Alex Bridgeman:  What strongly held belief have you changed your mind on it?

Sieva Kozinsky:  We covered some of this earlier, but it’s this idea that fast growth will solve all your problems. So, I come from the tech world where that is a well-known and strongly held belief. And you believe that momentum solves everything, so culture problems, systems problems, and everything. And sometimes that’s true. But my observation is that if you have a great business with a great product and great people, you can grow slowly and in a measured way over a long period of time, and you’re going to create way more value and way more durable value, which is what I really care about, than fast growth. So, speed of growth is actually something I discount now if we’re looking at a business that we’re looking to buy, and it’s growing at like 50 or 70% per year. To me, that’s a cause for concern. Because I’m wondering, is that growth sustainable? Is it growing? Is it attracting customers that are not actually durable or going to stick around? And so on. So that’s the main thing that I think about when you ask that question.

Alex Bridgeman:  Last one, what’s the best business you’ve come across or studied or seen?

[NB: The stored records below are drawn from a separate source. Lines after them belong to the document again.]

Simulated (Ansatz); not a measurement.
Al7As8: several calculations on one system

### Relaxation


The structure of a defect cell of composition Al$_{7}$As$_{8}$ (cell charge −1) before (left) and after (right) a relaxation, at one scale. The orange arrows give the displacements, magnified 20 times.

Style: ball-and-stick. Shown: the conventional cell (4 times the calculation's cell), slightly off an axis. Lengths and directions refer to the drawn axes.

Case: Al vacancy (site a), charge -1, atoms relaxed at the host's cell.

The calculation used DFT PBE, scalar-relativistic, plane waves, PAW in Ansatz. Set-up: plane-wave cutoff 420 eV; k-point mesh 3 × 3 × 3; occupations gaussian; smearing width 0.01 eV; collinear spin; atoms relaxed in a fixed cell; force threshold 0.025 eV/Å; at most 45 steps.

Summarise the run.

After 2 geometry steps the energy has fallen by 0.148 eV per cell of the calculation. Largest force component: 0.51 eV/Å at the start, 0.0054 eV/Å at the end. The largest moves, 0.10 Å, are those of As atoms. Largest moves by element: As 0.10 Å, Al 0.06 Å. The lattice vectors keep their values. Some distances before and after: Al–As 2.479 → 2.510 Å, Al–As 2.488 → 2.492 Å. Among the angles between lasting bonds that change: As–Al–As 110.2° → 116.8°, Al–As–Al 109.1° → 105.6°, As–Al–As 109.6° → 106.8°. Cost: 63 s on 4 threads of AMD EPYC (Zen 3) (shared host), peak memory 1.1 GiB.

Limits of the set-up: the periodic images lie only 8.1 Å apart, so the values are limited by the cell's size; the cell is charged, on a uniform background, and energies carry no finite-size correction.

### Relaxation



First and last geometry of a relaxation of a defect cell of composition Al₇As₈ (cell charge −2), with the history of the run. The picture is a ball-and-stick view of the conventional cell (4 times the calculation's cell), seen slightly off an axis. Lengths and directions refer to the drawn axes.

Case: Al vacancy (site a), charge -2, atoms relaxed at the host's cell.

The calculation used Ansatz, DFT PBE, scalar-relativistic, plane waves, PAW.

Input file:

Sieva Kozinsky:  Costco. Costco. Absolutely, Costco. And the second part of that answer is businesses that look like Costco. So, Costco has this incredible flywheel, which is they’ve taught us that they’re going to offer us the lowest prices that you can find anywhere with the best quality products that they can find. And they’re never going to upcharge on the margin. They have their buyers out there negotiating as hard as they can to get you the best quality, the best quality product at the lowest price. So if they get a super inexpensive pair of jeans that they need to sell, they’re not going to mark it up 25% because either way, you’re going to get a good deal, they’re still going to mark it, I think their markups like 7 or 8% or something like that, they’re always going to mark it up 8%. And it’s that trust that they’ve built with you. So basically, it’s created a flywheel, which is they lower their prices, which brings in more customers, then more customers show up, which allows them to apply more pressure to their manufacturers to give them even lower prices because of the volume that they’re buying at. And then they can lower their prices again, and then more customers come. So you have this beautiful flywheel where more customers equals lower prices, which equals more customers. And there’s a few examples of those types of businesses out there, but few as beautiful as Costco Corporation. One of the other businesses that I’ve been looking at that I’ve been really fascinated with for years, we don’t own anything here, but I would like to own something like this one day, which is a business buying group or business buying organization. Are you familiar with these?

Alex Bridgeman:  No, I’m not.

Sieva Kozinsky:  So, say you’re a doctor’s office, like a dentist or something like that, and you need to order those hand tools for your office. What you can do is you can order them directly, and then you’ll just pay the normal kind of markup price, retail markup price. Or you can join a business buying group. So, it can be a group of a thousand dentists that get together, and they all need the same exact parts, they all need the same exact tools. And now they have formed a group where they’re buying as that group, and therefore, they’re pushing down prices. So, they can get lower prices as a group, which then brings in more dentists because it’s more attractive to be part of that group, which then allows them to pressure the manufacturers more and get even cheaper prices. So, any business that has like a beautiful flywheel like that is something that has my eye.

Alex Bridgeman:  Seiva, thank you for coming on the podcast. This was super fun to get to chat with you more. I’m glad we got to meet at Berkshire and glad I got to show you a little around the town and give you some recommendations for your first time coming. So hope to get to see you next year and at future conferences and gatherings too.

Sieva Kozinsky:  Yeah, likewise, Alex. And thanks for hosting today. This was fun.